I had been feeling on the verge of burnout all week and stopping on the side of the trail was pretty much the culmination of that. I thought about turning around, but what would that do? I was 27 miles from the car. It wasn't like I could just call it quits right then and there. I was 14 miles from the north end of the trail - remember that getting to it had been my goal for the day. I decided to keep going at least that far and figure out what to do when I got there.

I got some texts from my training group.

(These are my people so I don't care if you know their names, haha. But from here on out I will refer to them by their initials, except for Jay because I already have a nickname for him and it's Dad)

And Ben.

And, understandably, there was a lot of ugly crying over the next 10 miles. My legs felt like lead weights and it was just so hard to keep going and ugh, even if I did keep going when I got to the end I had to turn around and go all the way back?
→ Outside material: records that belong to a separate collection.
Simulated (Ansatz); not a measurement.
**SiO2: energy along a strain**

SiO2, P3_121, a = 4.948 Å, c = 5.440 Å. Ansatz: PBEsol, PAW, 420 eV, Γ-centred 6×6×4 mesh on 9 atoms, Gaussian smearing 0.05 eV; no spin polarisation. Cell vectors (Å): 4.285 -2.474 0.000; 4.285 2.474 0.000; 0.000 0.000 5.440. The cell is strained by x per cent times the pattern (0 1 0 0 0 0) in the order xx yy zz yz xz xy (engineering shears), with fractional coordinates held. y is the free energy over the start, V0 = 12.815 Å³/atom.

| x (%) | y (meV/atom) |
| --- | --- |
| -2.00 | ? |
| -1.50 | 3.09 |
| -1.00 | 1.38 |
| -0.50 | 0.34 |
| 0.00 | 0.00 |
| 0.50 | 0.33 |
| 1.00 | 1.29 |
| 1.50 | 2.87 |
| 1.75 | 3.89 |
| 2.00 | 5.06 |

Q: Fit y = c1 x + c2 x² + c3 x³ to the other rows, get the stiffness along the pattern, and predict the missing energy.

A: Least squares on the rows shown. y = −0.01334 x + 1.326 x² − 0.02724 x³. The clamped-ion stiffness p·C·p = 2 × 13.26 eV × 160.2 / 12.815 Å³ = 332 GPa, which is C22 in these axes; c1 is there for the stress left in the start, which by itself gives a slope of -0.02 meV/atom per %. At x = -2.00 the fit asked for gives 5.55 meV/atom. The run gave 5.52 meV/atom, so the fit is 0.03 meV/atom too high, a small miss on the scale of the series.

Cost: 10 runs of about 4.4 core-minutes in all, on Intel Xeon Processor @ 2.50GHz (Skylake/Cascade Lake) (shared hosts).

With about 3 miles to go until I got to the trailhead, my coach finally texted back telling me to shut it down and try again next weekend when we all do a group ride together. I pulled over again to call him to talk and told him I was almost to the end, 40 miles away from my car, so I really had no choice but to keep going. He asked me if I had enough food - he is super concerned about nutrition, which is good because I seriously suck at it - and I didn't. I had already eaten a banana and apple and had raisins and a banana left, which wasn't really enough for another 3 hours. I had meant to pack a PBJ but I forgot, and I was definitely hungry. Then he told me that he often gets a cup of coffee and a candy bar in the middle of a long ride, so you better believe that once I made it to the trailhead and turned around, I made a beeline to the nearest 7-Eleven. I almost had a meltdown when they were out of iced coffee, but I compromised and settled on this instead and stood outside for about 10 minutes basking in my spoils.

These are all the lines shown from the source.